$\newcommand{\lg}{\langle}$ $\newcommand{\rg}{\rangle}$ A matrix $A \in \mathbb{R}^{n \times n}$ is semi positive defined if $\langle x, Ax \rangle = x^{T}Ax = \sum_{i,j=1}^{n} x_{i}A_{ij}x_{j} \ge 0$ for all $x \in \mathbb{R}^{n}$. Prove or give a counterexample
a)Let $v_{1},v_{2}, \ldots, v_{n}$ a basis of $R^{n}$. If $v_{j}^{T}Av_{j} \ge 0$ for all $1\le j \le n$ then $A$ is semi positive defined.
b) If $A \in \mathbb{R}^{n \times n}$ and $B \in \mathbb{R}^{n \times n}$ and satisfy $x^{T}Ax=x^{T}Bx$ for all $x\in \mathbb{R}^{n}$ then $A=B$.
c)If $A\in \mathbb{R}^{n \times n}$ is semi positive defined and symmetric then $\sqrt{A_{ii}A_{jj}} \ge |A_{ij}|$ for any $1\le i, j \le n$.
For a), is false. In $\mathbb{R}^{2}$, let $v_{1}=(1,0)$ and $v_{2}=(0,1)$ the canonical basis, and let $$A= \begin{equation} \begin{pmatrix} 0 & 2 \\ -3 & 0 \end{pmatrix} \end{equation} $$ Then $v_{1}^{T} A v_{1}=0$ and $v_{2}^{T}Av_{2}=0$, but $(1,1) A \begin{equation} \begin{pmatrix} 1 \\ 1 \\ \end{pmatrix} \end{equation} = -1 <0$.

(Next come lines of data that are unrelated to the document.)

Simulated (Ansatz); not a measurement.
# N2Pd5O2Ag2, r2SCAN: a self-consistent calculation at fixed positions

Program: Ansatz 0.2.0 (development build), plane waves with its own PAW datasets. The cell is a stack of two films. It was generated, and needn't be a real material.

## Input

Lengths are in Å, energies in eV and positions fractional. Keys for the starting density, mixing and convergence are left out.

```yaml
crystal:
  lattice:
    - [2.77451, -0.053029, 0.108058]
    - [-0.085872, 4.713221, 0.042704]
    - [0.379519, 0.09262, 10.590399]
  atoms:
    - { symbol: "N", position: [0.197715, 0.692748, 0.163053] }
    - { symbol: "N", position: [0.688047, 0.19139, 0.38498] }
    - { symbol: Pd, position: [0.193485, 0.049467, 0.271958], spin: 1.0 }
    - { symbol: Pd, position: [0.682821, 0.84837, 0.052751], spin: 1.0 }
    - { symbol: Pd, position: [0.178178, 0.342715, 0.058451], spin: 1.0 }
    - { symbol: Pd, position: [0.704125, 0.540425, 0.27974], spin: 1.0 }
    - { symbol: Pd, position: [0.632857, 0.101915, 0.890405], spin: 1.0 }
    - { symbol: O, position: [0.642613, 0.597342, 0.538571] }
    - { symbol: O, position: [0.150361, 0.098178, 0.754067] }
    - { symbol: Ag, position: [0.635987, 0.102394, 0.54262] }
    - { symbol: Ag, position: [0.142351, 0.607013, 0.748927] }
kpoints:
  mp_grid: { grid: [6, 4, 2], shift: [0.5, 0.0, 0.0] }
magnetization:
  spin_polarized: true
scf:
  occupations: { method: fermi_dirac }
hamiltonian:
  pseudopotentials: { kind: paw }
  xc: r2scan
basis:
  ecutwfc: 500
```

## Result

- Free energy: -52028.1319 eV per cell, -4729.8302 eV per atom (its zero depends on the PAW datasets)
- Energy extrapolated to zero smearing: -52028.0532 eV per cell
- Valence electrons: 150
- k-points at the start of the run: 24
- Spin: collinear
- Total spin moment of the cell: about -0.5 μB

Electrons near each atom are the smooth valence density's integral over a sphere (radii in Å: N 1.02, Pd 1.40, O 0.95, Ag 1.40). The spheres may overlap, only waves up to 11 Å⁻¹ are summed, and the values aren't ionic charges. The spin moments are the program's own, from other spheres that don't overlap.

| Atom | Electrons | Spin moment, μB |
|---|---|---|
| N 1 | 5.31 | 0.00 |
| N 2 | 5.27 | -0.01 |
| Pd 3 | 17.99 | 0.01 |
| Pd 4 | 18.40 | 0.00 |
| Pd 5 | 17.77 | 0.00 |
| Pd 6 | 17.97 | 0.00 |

b) false In $\mathbb{R}^{2}$, let $A=\begin{equation} \begin{pmatrix} 1 & 1 \\ -1 & 1 \end{pmatrix} \end{equation}$ and $B=\begin{equation} \begin{pmatrix} 1 & -1 \\ 1 & 1 \end{pmatrix} \end{equation}$, is easy to see thar for all $x\in \mathbb{R}^{2}$, $A$ and $B$ satisfy $x^{T}Ax=x^{T}Bx$ but $A \neq B$.
c) I think is true, but I don't know how to prove it, it seems kind obvious but I don't see it.